If [name of plaintiff] proves that [name of defendant] gave [name of agent]
the [authority/apparent authority] to act on behalf of [name of defendant],
then [name of agent] was [name of defendant]’s agent. This authority may
be shown by words or may be implied by the parties’ conduct. This
authority cannot be shown by the words of [name of agent] alone.
[In some circumstances, an individual can be the agent of both the
insured and the insurance company. [Name of plaintiff] claims that [name
of agent] was [[name of defendant]/[name of plaintiff]]’s agent for the
purpose of [describe limited agency; e.g., “collecting insurance payments”]

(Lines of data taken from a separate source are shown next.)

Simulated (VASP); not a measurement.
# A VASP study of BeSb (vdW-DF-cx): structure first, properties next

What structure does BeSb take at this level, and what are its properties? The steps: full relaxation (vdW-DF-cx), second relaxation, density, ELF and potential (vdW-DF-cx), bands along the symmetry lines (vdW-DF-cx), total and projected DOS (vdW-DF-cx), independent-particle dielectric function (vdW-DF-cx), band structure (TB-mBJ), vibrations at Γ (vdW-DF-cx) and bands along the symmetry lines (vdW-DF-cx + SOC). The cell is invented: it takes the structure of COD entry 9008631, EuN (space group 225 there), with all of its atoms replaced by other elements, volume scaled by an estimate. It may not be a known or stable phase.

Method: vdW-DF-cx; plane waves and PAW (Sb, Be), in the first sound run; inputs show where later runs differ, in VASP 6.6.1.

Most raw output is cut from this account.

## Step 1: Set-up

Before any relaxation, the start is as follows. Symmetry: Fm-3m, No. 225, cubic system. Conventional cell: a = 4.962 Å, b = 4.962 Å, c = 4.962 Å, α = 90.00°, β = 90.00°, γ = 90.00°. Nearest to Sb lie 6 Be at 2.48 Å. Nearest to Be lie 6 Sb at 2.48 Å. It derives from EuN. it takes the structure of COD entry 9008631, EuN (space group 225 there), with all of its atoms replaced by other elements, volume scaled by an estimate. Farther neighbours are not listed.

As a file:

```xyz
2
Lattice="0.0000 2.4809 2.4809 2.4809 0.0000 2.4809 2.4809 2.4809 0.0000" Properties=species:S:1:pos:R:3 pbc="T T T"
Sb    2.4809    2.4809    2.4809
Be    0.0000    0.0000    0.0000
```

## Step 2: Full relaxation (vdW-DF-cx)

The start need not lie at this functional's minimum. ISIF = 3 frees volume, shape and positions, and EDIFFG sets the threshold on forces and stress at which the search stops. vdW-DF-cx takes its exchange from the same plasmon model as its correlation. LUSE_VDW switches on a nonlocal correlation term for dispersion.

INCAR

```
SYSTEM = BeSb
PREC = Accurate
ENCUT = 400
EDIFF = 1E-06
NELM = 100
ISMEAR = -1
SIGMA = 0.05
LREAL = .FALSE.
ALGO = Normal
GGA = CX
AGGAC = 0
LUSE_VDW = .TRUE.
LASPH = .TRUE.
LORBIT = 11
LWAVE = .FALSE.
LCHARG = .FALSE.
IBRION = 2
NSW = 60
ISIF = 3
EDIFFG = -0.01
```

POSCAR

and therefore [describe dispute; e.g., “the insurer received plaintiff’s
payment”]. [Name of defendant] claims that [name of agent] was [[name of
defendant]/[name of plaintiff]]’s agent for the purpose of [describe limited
agency] and therefore [describe dispute].]
New September 2003
Directions for Use
The instructions in this series assume the plaintiff is the insured and the defendant is
the insurer. The party designations may be changed if appropriate to the facts of the
case.
This instruction must be modified based on the evidence presented and theories of
liability in the case. The distinction between an agent and a broker relationship may
be crucial in determining, for example, whether an insurance salesperson’s
representations bind the insurer, or whether the insurance salesperson has assumed a
specific duty to the insured.
If ostensible agency is an issue, the court may modify and give CACI No. 3709,
Ostensible Agent, in the Vicarious Responsibility series.
Sources and Authority
“Insurance Agent” Defined. Insurance Code section 31.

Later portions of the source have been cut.